Obligatory Gratitude Post 2018
Obligatory Gratitude Post, 2018 😀
It’s Thanksgiving (Almost)!
That time of year when Americans come together to do battle with the groaning board, avoid discussing politics, and … oh yeah … give thanks.
I mean, it’s right there in the name!
And even though today was a Bad Ballet Day, I have a lot to be grateful for this year.
I’m not going to enumerate all the things. That would take forevvvverrrr. Instead, I’m going to focus on the weirdest thing I’m grateful for. So here it is:
I’m grateful for being totally out of my depth.
Struggle Is How We Grow
When we’re out of our depth, we struggle.
In the moment, that sometimes feels awful. In fact, it frequently feels awful. Especially when you’ve taken a huge leap from being a big fish in a small pond to being the smallest (and most incompetent) fish in a big pond.
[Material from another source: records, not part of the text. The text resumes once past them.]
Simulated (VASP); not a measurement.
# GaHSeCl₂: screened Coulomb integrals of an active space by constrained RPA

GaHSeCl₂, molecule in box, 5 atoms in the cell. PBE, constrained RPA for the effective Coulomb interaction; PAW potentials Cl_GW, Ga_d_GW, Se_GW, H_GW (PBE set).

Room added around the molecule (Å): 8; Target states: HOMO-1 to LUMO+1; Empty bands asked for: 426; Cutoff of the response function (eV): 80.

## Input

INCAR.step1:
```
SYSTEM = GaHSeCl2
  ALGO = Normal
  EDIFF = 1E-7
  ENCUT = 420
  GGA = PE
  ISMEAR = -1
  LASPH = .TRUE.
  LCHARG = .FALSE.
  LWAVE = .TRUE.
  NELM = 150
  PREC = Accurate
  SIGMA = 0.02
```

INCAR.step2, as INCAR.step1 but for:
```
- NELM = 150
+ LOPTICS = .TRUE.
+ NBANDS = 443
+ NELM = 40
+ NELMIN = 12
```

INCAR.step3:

And yet, in this context, struggle means opportunity. When you’re at the bottom of the climb, there’s nowhere to go but up. The challenge is figuring out how to do that.
It’s too facile to say that struggle means growth. Sometimes, struggle means that either someone or something is impeding your progress (you might even be impeding it yourself).
But I think it’s pretty fair to say that growth means struggle. Not all of the time, but at least some of the time.
We grow stronger physically by making a zillion infinitesimal tears in our muscles. We grow stronger emotionally by making a zillion infinitesimal tears in our hearts.
We improve our skills not by working on the things we’ve already mastered (though that’s important, too), but by cracking away at the things we haven’t mastered yet.
Struggle and Arise
Our roughest spots are where we can improve the most (and, sometimes, the fastest). It just so happens that working on them is often frustrating AF.
So the next time I’m in the studio feeling frustrated and like I should just pack it in and consider a career in, like, anything other than dance, I will try to remind myself that I’m frustrated because I’m struggling, and I’m struggling because I’m growing and learning.
And I’ll try to be grateful for the struggle, because it means I’ve been granted an amazing opportunity.
I’m learning how to be a dancer at a new level. Mr D chose to roll the dice on me, and I’m immensely grateful for that, and for all the guidance of my many teachers and friends who helped me reach this point.